In many countries in the Americas, people's rights to organize, protest or speak out are severely compromised, according to a new report from the CIVICUS, Charity & Security Network, the Caribbean Policy Development Centre, the Latin American and Caribbean Network for Democracy (REDLAD), and the Rendir Cuentas initiative, Civic Space in the Americas.
The report, which draws on research submitted to the CIVICUS Monitor, notes that civic space is seriously restricted in more than one-third of countries in the Americas. Obstacles to freedoms of expression, peaceful assembly and association include threats to personal safety, denial of the right to protest, and surveillance and censorship. Between June 2016 and May 2017, the most serious abuses and violations included disruptions of protests through excessive force, violence against journalists (including killings) and censorship of the media, detention and criminalization of activists, and the introduction of legislative restrictions on civic space freedoms (including 19 such bills in the U.S.). Indigenous peoples, Afro-descendants, women, LGBTI people, migrants and other minority groups were particularly affected.
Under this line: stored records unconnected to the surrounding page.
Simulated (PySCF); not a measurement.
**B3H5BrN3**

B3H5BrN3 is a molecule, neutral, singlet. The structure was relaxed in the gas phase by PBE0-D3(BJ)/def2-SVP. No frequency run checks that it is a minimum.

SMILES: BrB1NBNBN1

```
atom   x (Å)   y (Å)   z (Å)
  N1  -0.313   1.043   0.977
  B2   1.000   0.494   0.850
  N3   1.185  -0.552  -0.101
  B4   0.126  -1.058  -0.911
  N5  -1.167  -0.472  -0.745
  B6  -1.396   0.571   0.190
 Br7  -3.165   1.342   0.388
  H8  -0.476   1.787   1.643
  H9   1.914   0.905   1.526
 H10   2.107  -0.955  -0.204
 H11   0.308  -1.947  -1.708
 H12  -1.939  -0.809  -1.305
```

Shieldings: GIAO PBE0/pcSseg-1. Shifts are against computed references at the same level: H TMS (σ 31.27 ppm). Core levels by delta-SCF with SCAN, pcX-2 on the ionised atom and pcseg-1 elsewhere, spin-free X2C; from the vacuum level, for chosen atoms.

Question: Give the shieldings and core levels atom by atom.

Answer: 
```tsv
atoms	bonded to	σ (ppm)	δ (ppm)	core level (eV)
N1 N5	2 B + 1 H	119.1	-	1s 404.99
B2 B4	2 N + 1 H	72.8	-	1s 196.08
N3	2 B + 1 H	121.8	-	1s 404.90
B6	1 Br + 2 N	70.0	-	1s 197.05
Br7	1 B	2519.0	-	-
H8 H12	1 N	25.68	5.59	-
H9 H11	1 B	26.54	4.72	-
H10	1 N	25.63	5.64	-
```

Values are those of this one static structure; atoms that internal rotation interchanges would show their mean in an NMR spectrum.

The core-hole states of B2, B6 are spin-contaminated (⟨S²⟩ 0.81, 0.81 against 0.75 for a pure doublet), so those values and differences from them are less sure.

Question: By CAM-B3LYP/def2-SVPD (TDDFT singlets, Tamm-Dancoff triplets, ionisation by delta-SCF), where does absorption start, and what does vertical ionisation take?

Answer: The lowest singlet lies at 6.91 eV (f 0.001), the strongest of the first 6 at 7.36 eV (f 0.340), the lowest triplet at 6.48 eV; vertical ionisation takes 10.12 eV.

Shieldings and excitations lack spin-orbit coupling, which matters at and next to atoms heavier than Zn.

In the U.S., which was recently placed on the Monitor's Watch List due to the rapid decline in these freedoms, various local police departments are conducting surveillance of protesters, including members of the Black Lives Matter movement. This is in addition to the repression and arbitrary arrests in 2016 of the Standing Rock Sioux tribe members and activists during protests against the Dakota access pipeline. Reports also confirmed that the Inauguration Day protests in Washington, D.C., were infiltrated by undercover police agents. The report also cites the Charity & Security Network's recent report on Financial Access for U.S. Nonprofits for evidence that two-thirds of nonprofits working internationally have experienced obstacles in banking.